A PET plant in West Virginia and an R&D center in Ohio have a surprising new owner in Asian PET giant Far East New Century Corp.
FENC, which is based in Taipei, Taiwan, has successfully bid $33.5 million for the 800 million pound--per-year capacity resin plant in Apple Grove, W.Va., and a related lab facility in Sharon Center, Ohio. Both properties had been part of M&G Polymers, which filed for bankruptcy in October. The Apple Grove plant has been down since that time, laying off 130 workers.
The deal "is a strategic action" and will be FENC's first production site in the United States, FENC officials said in a Feb. 2 news release. They added that FENC, which claims to have been Asia's first PET maker and a current top five producer globally, considered several factors in making the offer.
Regarding sales, officials said that the United States is one of FENC's major PET markets, and that a U.S.-based plant will be close to its customers. They added that the U.S. has been increasing non-tariff barriers to trade for importing to the American market. U.S. producers continuously launched anti-dumping case against Taiwanese PET makers in recent years.
A new tariff request against Taiwan was sent to the U.S. Trade Commission in September, claiming that Taiwan and four other countries have been dumping PET resin in the U.S. market at unfairly low prices.
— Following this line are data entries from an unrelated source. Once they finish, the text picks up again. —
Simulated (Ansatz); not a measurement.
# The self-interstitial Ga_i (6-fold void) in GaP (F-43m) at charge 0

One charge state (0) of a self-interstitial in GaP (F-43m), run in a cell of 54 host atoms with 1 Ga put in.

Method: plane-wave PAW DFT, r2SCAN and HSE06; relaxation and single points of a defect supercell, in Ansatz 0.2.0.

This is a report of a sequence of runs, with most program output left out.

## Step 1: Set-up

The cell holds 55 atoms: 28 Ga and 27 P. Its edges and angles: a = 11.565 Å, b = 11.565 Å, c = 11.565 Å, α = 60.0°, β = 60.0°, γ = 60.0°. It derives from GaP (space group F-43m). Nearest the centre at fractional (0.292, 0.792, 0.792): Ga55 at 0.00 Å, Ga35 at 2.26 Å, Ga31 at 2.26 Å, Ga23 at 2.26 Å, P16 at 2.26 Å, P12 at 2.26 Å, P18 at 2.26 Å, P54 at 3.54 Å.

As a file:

For production, FENC officials said that a complete supply chain of upstream feedstock has been built in the United States. They added that tax reform bills have reduced corporate tax rates. These factors, as well as cheaper energy costs and the appreciation of the Taiwanese dollar against the U.S. dollar, "mean that now is an excellent time to invest in the U.S.," officials said.
FENC operates PET plants in Taiwan and China, and will open a new PET unit in Vietnam in June.
Bangkok-based materials company Indorama Ventures Public Co. Ltd. had bid $10 million to buy the West Virginia and Ohio assets in court documents filed Jan. 12 with U.S. Bankruptcy Court in Wilmington, Del.
Indorama was a supplier of raw materials to M&G and is owed almost $60 million, according to court documents. M&G had owned the Apple Grove and Sharon Center assets since 2000, when it bought them from Shell Chemical Co. Shell had purchased those properties in 1992 from Goodyear Tire & Rubber Co.
M&G, which is based in Houston, with corporate ownership in Tortona, Italy, also is seeking a buyer for its massive PET facility — named Project Jumbo — in Corpus Christi, Texas. That location is only partially finished. Cost overruns on the Corpus Christi project played a major role in M&G's bankruptcy filing.